Saturday, April 22, 2017


EARTH DAY…  Every day is Earth Day for all of us who want to see our planet and the people who live on it move toward good health. When I go out with my camera to look for pictures for my BLOG, I am awed by the beauty of the earth.  When I look closely at a tree or at a whole forest of trees on a mountainside, I am looking for signs of health for the planet.  Every tree and every other living thing represents in one way or another an effect each of us has on the living Earth. I have posted pictures on the BLOG of a particularly beautiful Rainbow Eucalyptus growing behind the Museum of Photographic Arts, and every time I pass by this tree and other trees living with us in San Diego, I am saddened to see the scars on bark of many trees where thoughtless persons have carved initials. I always wonder why. 

Today in Washington, D.C., and in many other cities around the world we are celebrating life, and we are affirming the importance of the science that addresses the health of the Earth. President Trump’s administration is actively taking apart programs that were established to limit the damage we are doing to the earth.  

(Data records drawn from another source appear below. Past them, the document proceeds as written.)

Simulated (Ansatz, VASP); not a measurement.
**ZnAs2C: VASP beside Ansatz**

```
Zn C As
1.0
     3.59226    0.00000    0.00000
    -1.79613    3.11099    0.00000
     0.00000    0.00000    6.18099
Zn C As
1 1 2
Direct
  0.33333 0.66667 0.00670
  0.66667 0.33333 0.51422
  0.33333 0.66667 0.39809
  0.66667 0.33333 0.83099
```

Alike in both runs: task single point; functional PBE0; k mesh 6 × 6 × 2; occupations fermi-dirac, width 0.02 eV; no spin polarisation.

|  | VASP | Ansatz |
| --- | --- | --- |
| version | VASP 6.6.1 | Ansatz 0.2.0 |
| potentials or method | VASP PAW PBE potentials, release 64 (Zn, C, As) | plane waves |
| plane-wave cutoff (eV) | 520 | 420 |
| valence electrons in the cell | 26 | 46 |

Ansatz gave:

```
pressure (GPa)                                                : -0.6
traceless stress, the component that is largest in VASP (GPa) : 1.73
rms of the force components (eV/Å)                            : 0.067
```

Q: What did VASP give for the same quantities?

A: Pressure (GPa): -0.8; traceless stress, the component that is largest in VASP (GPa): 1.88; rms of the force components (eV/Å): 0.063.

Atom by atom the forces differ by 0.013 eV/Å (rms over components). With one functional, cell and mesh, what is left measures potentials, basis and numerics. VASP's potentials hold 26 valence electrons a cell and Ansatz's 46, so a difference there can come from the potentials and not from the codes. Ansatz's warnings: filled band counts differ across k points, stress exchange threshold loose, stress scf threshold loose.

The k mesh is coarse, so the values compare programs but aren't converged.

The earth’s population in the year that I was born was around 2 billion.  Now the population is more than 7 billion.  The Earth population will probably reach 8 billion by 2025. President Trump has assured coal miners that they will have no limits placed on their mining activities.  He has removed the limits on installing pipe lines to transport petroleum across American land. He denies that climate change is happening because of business activities, and he is unwilling to put limitations on companies if those limitations cut back on production. 

A dictionary definition of science: Science is the intellectual and practical activity encompassing the systematic study of the structure and behavior of the physical and natural world through observation and experimenting. World population has grown from 2 billion to 7.4 billion in the eight decades of my life. I am not a scientist, but my experience of being alive and alert on the Earth for those eight decades would make me seem silly if I thought that the changes I have seen in the natural world in my lifetime have not changed my environment. I have lived in San Diego for 30 years, and I can see all around me signs of change in the time that I have lived here.


Denying climate change is silly.  Doing nothing to address the problems that are inevitable is also silly. We must look to science for answers to the problems brought on by climate change, and when scientists give us proof that change is necessary, we must not ignore what we are being told.  We must change whatever we can change in order to make sure the world we are making for ourselves and for future generations will be a healthy place.